Capital One Financial Corp.’s (COF - Analyst Report) second-quarter 2013 earnings of $1.87 per share surpassed the Zacks Consensus Estimate of $1.74. Moreover, this was above $1.79 earned in the prior-year quarter.
Better-than-expected results were aided by top-line growth, partially offset by a rise in operating expenses. Moreover, strong profitability and capital ratios, along with an improving asset quality were the other highlights. Further, enhanced capital deployment depicts a robust balance sheet position.
Net income from continuing operations for the second quarter came in at $1.24 billion or $2.07 per share, compared with $1.14 billion or $1.92 per share in the previous quarter.
Performance in Detail
Capital One’s net revenue for the reported quarter was $5.64 billion, up 1.7% sequentially. Moreover, net revenue beat the Zacks Consensus Estimate of $5.52 billion.

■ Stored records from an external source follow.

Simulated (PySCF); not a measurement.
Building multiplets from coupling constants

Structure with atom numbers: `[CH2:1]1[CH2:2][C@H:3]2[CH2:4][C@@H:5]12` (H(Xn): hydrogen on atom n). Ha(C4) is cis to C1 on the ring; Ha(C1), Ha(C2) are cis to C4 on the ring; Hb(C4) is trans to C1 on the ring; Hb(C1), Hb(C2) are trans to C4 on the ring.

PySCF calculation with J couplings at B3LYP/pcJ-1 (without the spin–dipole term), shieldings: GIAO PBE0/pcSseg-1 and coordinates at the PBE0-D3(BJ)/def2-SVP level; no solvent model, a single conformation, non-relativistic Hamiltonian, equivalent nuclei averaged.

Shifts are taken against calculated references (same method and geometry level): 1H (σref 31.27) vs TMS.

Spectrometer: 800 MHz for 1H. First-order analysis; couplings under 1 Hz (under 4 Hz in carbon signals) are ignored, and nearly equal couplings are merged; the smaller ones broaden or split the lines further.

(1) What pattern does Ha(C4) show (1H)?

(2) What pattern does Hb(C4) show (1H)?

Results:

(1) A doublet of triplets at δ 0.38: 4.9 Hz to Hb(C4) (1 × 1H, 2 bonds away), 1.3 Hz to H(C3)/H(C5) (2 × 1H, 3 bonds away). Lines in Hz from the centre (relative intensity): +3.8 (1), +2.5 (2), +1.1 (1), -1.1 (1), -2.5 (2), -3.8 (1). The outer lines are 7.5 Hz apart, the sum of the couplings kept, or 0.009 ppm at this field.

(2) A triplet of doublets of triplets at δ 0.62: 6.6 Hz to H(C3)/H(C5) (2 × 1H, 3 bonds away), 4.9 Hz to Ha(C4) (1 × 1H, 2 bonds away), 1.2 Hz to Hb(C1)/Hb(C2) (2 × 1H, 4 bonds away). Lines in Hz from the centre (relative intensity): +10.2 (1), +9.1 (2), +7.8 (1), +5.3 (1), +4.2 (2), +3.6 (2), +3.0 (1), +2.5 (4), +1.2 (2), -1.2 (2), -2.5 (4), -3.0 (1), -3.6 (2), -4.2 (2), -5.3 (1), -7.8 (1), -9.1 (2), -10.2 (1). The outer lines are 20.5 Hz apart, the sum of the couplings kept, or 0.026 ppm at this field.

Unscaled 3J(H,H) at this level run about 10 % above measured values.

Net interest income for the quarter declined marginally from the previous quarter to $4.55 billion. However, net interest margin increased 12 basis points (bps) sequentially to 6.83%.
Non-interest income grew 10.6% from $981 million in the last quarter to $1.09 billion in the reported quarter. The rise was mainly driven by an increase in interchange fees.
Capital One’s operating expenses inched up 1.0% from the prior quarter to $3.06 billion. The rise was mainly due to an increase in salaries and associate benefits costs, partly offset by a decline in marketing expenses as well as acquisition-related costs.
The managed efficiency ratio improved to 54.26% from 54.55% in the prior quarter. A fall in efficiency ratio indicates rise in profitability.
Capital One’s credit quality improved during the reported quarter. Net charge-off rate declined 17 bps sequentially to 2.03%. Similarly, the 30-plus day performing delinquency rate decreased 2 bps from the prior quarter to 2.35%.
Moreover, allowance, as a percentage of reported loans held for investment, came in at 2.30%, down 11 bps from the previous quarter. Additionally, provision for credit losses plunged 13.9% sequentially to $762 million.
Capital and Profitability Ratios
Capital One’s capital and profitability ratios continued to improve in the reported quarter. As of Jun 30, 2013, return on average assets improved to 1.66% from 1.51% as of Mar 31, 2013. Similarly, return on average common equity improved to 11.97% from 11.23% in the prior quarter.
As of Jun 30, 2013, Tier 1 risk-based capital ratio came in at 12.4%, up from 12.2% as of Mar 31, 2013. Moreover, total risk-based capital ratio grew to 14.7% from 14.4% as of Mar 31, 2013.
Further, the company’s tangible book value per share was $41.57 as of Jun 30, 2013, down from $41.87 as of Mar 31, 2013.
Capital Deployment Plans
Earlier this month, Capital One announced a repurchase authorization of up to $1.0 billion shares by its board of directors. This followed the Federal Reserve’s approval of its capital plan in March. However, this buyback program under which shares can be repurchased through Mar 2014, is subject to certain conditions.
Capital One will be allowed to undertake the repurchase program after it successfully completes the sale of Best Buy Co.’s credit-card business to Citigroup Inc. (C - Analyst Report) . This deal is expected to close in the third quarter of 2013.
Additionally, consistent with its capital plan, In May 2013, Capital One hiked its quarterly dividend 500% to 30 cents per share. The new dividend was paid on May 23, 2013 to shareholders of record as on May 13, 2013.
We anticipate continued synergies from Capital One’s geographic diversification and 2 of its major acquisitions, namely HSBC Holdings plc’s credit card business and ING Direct USA, the online banking unit of ING Groep NV (ING - Snapshot Report) . Moreover, the resilience shown by most of the company’s businesses will continue to support its financials.
Nevertheless, exposure to commercial real estate, a weak demand for loans and the impact of new financial regulations are expected to dent results in the near term.
Capital One currently carries a Zacks Rank #2 (Buy).